TIME TO BIN THE TOBIN TAX
While the UK veto on the Financial Transactions Tax (or “Tobin Tax”) is solid, an FTT could still cause significant damage to the UK financial services industry if it is introduced –as is being planned – by a group of eurozone countries, warns renowned international tax expert John Chown.
Published to coincide with a high level, cross-party online web seminar on the subject– speakers including Andrew Tyrie MP and President Barroso’s former special adviser, Roger Liddle (see http://tobintax.theinformationdaily.com/) – John Chown demonstrates the flaws in the arguments in favour of an FTT:
- it would not enhance market stability
- it would not curb “undesirable financial activity”
- it would not raise substantial funds for various “good causes”
- its burden would not fall on bankers and financial traders but on pensioners, employees and consumers
- Its impact would fall disproportionately on the UK.
But he also shows that if an FTT were introduced under enhanced co-operation –as is currently being planned by France and Germany – UK branches of French and German financial institutions could be fully liable to an FTT on all transactions. Even subsidiaries of German and French financial institutions could be affected if it were shown that the risk in any transaction had been passed back to the parent company.

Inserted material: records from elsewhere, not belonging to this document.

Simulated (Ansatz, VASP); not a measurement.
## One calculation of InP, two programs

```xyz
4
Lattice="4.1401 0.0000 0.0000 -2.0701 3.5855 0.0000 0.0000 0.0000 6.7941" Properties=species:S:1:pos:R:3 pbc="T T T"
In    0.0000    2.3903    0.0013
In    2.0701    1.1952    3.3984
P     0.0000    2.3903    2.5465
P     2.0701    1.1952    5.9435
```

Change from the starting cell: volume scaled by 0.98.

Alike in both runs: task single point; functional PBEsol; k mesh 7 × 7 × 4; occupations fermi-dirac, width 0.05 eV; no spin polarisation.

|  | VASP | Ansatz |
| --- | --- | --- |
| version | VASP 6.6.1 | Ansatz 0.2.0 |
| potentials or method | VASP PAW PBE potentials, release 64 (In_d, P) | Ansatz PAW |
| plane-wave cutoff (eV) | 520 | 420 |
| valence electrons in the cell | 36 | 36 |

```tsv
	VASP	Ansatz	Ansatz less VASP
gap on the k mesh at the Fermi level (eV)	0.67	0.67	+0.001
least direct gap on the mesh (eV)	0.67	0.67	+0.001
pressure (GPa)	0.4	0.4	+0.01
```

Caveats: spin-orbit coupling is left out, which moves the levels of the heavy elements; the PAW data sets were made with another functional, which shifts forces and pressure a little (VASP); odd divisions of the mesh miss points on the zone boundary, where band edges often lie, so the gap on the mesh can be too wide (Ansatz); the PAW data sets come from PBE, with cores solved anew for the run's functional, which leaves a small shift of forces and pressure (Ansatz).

In addition, any legislation for an FTT (whether on an EU-wide basis or within a set of member states) will be enormously complex; and will be subject to many years of legal dispute (which would probably have to be settled at the ECJ). The resulting uncertainty could only be severely damaging to the UK financial services industry.
He concludes that it is therefore essential that the UK uses every possible method to ensure that an FTT is not introduced at any level in the EU.